Workshop on innovation policies for Cultural Heritage Institutions [Budapest, 10 July 2015]

The European project CIVIC EPISTEMOLOGIES is organising a second workshop on Citizen Science in Budapest, 10th of July. KU Leuven was host to the first workshop that presented a first draft of the 'Roadmap for broadening e-Infrastructure deployment to support citizen researchers in digital culture'.

Using the valuable input received during and after the Leuven workshop, a second version of the Roadmap has just been released. This will be the basis for the discussion that we will continue to carry out with our community, both online and in the occasion of the new Workshop in Budapest on 10 July 2015.
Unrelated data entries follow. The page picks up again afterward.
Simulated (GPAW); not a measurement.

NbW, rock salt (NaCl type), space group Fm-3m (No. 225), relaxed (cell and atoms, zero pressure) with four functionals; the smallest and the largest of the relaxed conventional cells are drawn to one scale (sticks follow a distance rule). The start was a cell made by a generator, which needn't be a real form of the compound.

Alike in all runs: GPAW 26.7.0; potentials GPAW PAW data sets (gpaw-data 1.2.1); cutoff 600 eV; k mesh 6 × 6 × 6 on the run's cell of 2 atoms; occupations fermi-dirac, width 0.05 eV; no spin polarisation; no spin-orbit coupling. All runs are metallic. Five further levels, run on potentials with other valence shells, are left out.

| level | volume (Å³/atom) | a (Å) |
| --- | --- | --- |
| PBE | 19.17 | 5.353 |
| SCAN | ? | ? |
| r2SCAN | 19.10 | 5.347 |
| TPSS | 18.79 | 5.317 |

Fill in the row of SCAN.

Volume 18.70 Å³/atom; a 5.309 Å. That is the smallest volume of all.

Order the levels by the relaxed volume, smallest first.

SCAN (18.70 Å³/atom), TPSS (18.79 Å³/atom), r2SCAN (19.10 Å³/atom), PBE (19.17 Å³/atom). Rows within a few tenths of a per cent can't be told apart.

You can download and provide input on the Roadmap on the website: 

During the Budapest Workshop both project represenatives and external experts are invited to present interesting cases on Citizen science projects, infrastructure and policy. Roxanne Wyns from LIBIS, KU Leuven will present as keynote some successful examples of citizen science projects.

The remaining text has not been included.